Current Business Cycle Dissected
The questions we should ask are: did we have a business cycle up until Feb 27? What are the unintended consequences driving the “turn” in that business cycle? What/ when is the next business cycle and what consequences does it have on our personal finance?
Of course, there was a business cycle on the offing especially since the end of 2002. Since then, the stock market have been hitting new highs every quarter courtesy of a number of reasons chief amongst them being: Cheap Money (read low interest rates), high corporate profit and BRIC (I prefer CRIB) Boom which opened up a considerably huge market in highly populated China, India and Brazil. The net consequential effect of all of these was a booming housing market and net overall increase in wealth and spending in the internal economy.

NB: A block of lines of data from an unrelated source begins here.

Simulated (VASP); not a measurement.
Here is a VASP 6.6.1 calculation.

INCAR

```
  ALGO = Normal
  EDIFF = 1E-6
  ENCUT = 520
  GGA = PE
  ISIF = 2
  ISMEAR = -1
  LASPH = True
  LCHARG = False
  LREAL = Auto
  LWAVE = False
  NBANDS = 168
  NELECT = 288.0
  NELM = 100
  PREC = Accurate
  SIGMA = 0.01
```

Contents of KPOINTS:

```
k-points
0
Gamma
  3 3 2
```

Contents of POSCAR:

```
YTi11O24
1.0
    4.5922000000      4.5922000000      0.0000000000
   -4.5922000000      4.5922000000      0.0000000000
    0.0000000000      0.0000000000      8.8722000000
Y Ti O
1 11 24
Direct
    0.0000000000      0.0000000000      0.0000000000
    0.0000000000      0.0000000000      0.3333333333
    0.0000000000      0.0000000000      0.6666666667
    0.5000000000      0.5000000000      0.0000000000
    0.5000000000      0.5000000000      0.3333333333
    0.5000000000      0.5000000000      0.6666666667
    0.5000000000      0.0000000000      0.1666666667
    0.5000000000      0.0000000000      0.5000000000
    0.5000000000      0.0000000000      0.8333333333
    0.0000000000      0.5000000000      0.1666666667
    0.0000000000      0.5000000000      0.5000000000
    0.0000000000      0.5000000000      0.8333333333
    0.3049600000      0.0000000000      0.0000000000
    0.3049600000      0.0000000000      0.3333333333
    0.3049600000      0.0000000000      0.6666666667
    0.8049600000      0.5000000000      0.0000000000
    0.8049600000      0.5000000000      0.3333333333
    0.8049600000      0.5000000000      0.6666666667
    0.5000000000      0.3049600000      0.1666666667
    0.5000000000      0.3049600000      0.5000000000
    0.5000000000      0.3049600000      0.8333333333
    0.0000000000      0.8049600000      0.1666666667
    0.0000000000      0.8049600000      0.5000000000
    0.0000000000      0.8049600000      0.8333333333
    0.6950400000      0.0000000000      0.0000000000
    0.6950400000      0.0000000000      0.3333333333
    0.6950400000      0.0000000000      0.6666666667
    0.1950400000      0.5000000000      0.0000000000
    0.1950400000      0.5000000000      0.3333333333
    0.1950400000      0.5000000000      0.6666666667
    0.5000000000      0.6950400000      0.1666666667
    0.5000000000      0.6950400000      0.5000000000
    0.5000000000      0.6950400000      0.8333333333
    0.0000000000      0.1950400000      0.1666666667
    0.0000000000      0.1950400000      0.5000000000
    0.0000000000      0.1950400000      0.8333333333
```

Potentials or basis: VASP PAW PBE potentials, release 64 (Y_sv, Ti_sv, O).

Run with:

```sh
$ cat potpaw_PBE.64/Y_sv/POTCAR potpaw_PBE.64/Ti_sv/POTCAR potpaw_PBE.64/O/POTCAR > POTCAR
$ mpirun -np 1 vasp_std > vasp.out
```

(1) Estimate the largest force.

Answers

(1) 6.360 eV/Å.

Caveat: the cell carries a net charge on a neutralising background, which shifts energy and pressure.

What are the factors external factors and unintended consequences driving the turn? Like any good balanced natural cycle, the same thing responsible for the boom is responsible for the burst. In this case, cheap money have made the internal economy soaked in high public deficit spending (ask those drunk legislators in DC) and the escalating home value has caused your neighbor to borrow all the equity off his property putting your own portfolio at considerable risk (ask holders of NEW and NFI stocks that have fell 80% since January whether they were credit bingers too). In addition to all of these, we have the New Communist (sorry Democratic) Party in Congress that is determined to stifle China, and promote protectionism all factors that will drive huge private equity buy outs(where the big boys are) and low risk taking and Feds insistence on driving up rates to negate those and other extreme corporate action.
What has peaked?
Remember the one trick pony argument of Armstrong which I deduced in the last post as: “a peaking of a singular self driven factor relative to the rest generally result in a spasm across board which jumpstarts a boom or a recession” Hence, what singular factor will peak this year and cause the correction that is all but assured?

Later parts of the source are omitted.